I can answer any employment-based immigration question including questions about PERM labor certifications, H-1B skilled workers, L-1A multinational managers or executives and L-1B specialized knowledge, R-1 and I-360 religious workers, investor cases (E Treaty Trader and E Treaty Investors and EB-5 "million dollar investors") and O-1 extraordinary ability cases. I can also answer any questions regarding family-based immigration, such as adoptions, waiver cases, consular processing (using foreign consulates to enter as an immigrant), marriage and fiance/fiancee cases, 245(i) cases, VAWA (Violence Against Women's Act), battered spouses, and Child Status Protection Act (CSPA).


I have over 12 years of experience in business and family immigration. I was a former law clerk for the Executive Officer for Immigration Review (the immigration courts) in San Francisco and I current serve as the California Service Center's (CSC) liaison on behalf of the Los Angeles County Bar Association. I represent individuals and corporations alike, ranging from professionals in the high tech, science, liberal arts fields. I have a special niche in working with start-up companies and individuals with more complex immigration issues.

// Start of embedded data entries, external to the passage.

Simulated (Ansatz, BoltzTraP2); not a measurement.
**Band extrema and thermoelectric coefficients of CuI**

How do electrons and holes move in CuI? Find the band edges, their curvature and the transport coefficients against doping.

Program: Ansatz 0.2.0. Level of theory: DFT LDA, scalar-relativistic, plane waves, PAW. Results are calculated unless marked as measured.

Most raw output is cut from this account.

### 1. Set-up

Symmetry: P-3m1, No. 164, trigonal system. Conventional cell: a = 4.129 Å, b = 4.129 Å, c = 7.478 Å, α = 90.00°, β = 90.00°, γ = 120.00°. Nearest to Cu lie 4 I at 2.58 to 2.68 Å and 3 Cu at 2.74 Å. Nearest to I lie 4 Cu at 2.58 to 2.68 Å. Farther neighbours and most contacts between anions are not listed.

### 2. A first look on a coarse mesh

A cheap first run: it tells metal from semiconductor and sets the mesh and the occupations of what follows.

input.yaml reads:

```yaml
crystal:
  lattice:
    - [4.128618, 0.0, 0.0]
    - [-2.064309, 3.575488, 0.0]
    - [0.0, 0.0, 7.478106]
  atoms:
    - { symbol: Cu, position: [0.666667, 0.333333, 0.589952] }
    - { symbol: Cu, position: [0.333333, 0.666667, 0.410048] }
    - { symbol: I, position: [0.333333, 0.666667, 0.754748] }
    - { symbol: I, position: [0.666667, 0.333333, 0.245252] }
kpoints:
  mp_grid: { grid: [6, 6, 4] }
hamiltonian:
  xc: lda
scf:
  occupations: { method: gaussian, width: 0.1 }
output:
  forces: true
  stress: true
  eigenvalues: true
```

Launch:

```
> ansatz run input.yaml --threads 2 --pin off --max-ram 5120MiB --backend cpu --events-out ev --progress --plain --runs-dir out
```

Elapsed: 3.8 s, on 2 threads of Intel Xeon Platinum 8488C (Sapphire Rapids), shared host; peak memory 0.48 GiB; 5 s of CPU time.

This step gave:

Member, American Immigration Lawyers Association Member, Los Angeles County Bar Association, Executive Committee on Immigration

J.D., University of California at Davis - King Hall School of Law (1997) B.A., University of California at Irvine, cum laude (1994)

Awards and Honors
2005, 2006, 2007, 2008: Selected to Southern California Rising Star - Super Lawyers List (an honor shared by no more than 2.5% of the attorneys practicing in the entire Southern California region) Faculty/Moderator on various AILA and LACBA continuing legal education seminars in the following topics: H-1B, O-1, religious workers, business immigration visas

Past/Present Clients
My typical business clients can range from a start-up company, established engineering and software research and development companies, manufacturing, trade and distribution companies, public and private schools, and religious organizations. Family clients include spouses, parent-child petitions, siblings, naturalization, and most especially, representation of abandoned and neglected children viewed as orphans under the immigration law. I have represented many clients who relied on special provisions of the immigration law to preserve or "grandfather" benefits to family members in limited (and complicated) circumstances, to avoid re-application fees and longer waiting times.